Something Thai Inc.

Iowan Satisfies Taste for Thai

By Mark Kawar
World-Herald staff writer
October 10, 2003

Iowan Satisfies Taste for ThaiCARROLL, Iowa - Here in the heart of meat-and-potatoes country, it's a pretty safe bet that Lisa Danzer is the only person who makes her living selling fish sauce and lemon grass.

Carroll has no Thai restaurants, no Thai residents and practically no Asian influence at all.

Yet Danzer, a blond Carroll native who tasted her first Thai food less than two years ago, is co-owner of one of the few companies in the country that import Thai food, supplying restaurants, frozen-food makers and consumers with everything from dried shrimp to pickled ginger.

Her company - Something Thai - and another Thai food importer she works for - Temple of Thai - both have their headquarters in this town of 10,000 about 100 miles northeast of Omaha.

"It's a wonderful thing," said Danzer, sipping a bowl of bright-yellow egg drop soup at one of Carroll's two Chinese restaurants, "how you can live anywhere and work over the Internet."

Thanks to the wonders of technology, Danzer can sit in her Carroll home office, surrounded by nothing more Thai than a few catalogs and fruit carving knives, and manage the U.S. side of both companies' operations. Nearly all sales come through the companies' Web sites - www.templeofthai.com and www.somethingthai.com.

Most of the food ends up in California and large East Coast cities with large Thai populations.

Karla Baumhover Pengsagun, Danzer's partner in Something Thai and the owner of Temple of Thai, handles the Thailand side of the businesses from her home on the tropical resort island of Koh Phangan.

Carroll and Koh Phangan are nearly exactly opposite each other on the globe - and that's hardly the biggest difference between the two places.

Carroll's largest industries are telemarketing, ham processing and window manufacturing. The town has 10,000 residents and nearly 50 churches.

Koh Phangan, is an Thai island about 300 miles south of Bangkok. It draws tourists from around the world to its idyllic white sand beaches, lush jungles and year-round sunshine.

For Baumhover Pengsagun, another Carroll native and Danzer's childhood friend, Temple of Thai was the culmination of years of cultural wandering.

Baumhover Pengsagun left Iowa after college to work in finance and later in food wholesaling in New York City.

But the daily grind of New York life wasn't for her, and after quitting her job, she found herself traveling through Thailand, taking in the scenery and the food.

It was on Koh Phangan that she met her future husband, Mayo Pengsagun, when he gave her a ride in his water taxi.

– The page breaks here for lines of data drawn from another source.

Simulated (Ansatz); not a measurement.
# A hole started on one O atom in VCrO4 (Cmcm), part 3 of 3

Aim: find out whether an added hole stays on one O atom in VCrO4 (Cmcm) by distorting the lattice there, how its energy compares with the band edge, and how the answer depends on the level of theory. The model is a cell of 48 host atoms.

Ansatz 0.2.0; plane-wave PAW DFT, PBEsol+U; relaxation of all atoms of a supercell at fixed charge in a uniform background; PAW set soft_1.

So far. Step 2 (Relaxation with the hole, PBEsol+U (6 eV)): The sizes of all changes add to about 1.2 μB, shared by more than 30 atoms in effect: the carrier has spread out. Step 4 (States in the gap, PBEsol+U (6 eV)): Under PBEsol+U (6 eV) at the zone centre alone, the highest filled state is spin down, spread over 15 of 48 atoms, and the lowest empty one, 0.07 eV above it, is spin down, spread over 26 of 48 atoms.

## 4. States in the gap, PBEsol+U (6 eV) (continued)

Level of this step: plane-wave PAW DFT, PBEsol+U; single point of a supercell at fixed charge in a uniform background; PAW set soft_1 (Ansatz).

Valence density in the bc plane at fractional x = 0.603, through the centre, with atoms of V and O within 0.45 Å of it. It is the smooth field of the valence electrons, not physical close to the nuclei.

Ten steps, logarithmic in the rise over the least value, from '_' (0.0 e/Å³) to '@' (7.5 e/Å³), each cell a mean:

"He turned out to be a very good cook, so I stayed!" she wrote from Thailand in an e-mail interview. His second career was as a cook at a Koh Phangan resort.

After a brief stint as resort entrepreneurs on another Thai island, the couple moved to Carroll, where they founded Temple of Thai in 1999. Baumhover Pengsagun didn't do any market research, but she saw that Americans were getting a taste for foreign foods, and she saw room in the market for more Thai imports to spice up their diets.

Last year, the United States imported about $1.9 billion worth of Thai food, mostly shrimp and other commodities, according to the U.S. Department of Agriculture.

Specialty food imports from all countries, among them products such as Temple of Thai's prawn crackers and satay marinade, fetch about $50 billion a year, according to the National Association for the Specialty Food Trade.

John Roberts, the group's president, said the market for such foods has approximately doubled in the past five years because Americans' tastes are increasingly turning toward the exotic.

"It's grown tremendously from when ethnic foods were only sold to Germans at German grocery stores or to Italians at Italian grocery stores," he said.

Temple of Thai and Something Thai receive about 1,800 orders a year. Baumhover Pengsagun would not disclose the companies' revenues.

The couple are back in Thailand now - they never planned to stay long in Carroll - working with food suppliers. But they couldn't have left without someone to handle the U.S. end of their fledgling company.

That's where Danzer came in. She and Baumhover Pengsagun went to high school together in Carroll but lost touch after graduation. While Baumhover Pengsagun went off to the University of Iowa, and then to New York, Danzer stuck around Carroll, briefly living in Omaha before the pull of home brought her back.

When Baumhover Pengsagun returned to Carroll, Danzer was selling her consignment store and needed a job.

That's when Karla and Mayo Pengsagun invited her over to dinner - Danzer's first taste of Thai food.

"He made a whole fish, in the Thai style" - with the head still on, staring back at them, Danzer said. "It might have been the spiciest thing I'd ever eaten."

Her husband, Danzer said, was a bit taken aback by the meal, but she continued eating Thai food and soon was working for Temple of Thai - just in time for the couple to return to Thailand.

In March, the three formed a new company, Something Thai, to sell imported Thai food in bulk to restaurants and food processors.

None of the food from either company actually goes through Carroll - it is shipped from Thailand to a New York warehouse and then on to customers. The companies have three employees, all Thai, in New York.

"We're hoping to open a warehouse here one day," she said.

The partners also plan to expand the business into other areas such as Thai massage oils and fruit carving knives.

Danzer laughs at the possibility of a big building filled with spicy curries and decorated like a Thai temple sitting along Carroll's main street.

"That would shake things up here."

© 2008 Something Thai Inc.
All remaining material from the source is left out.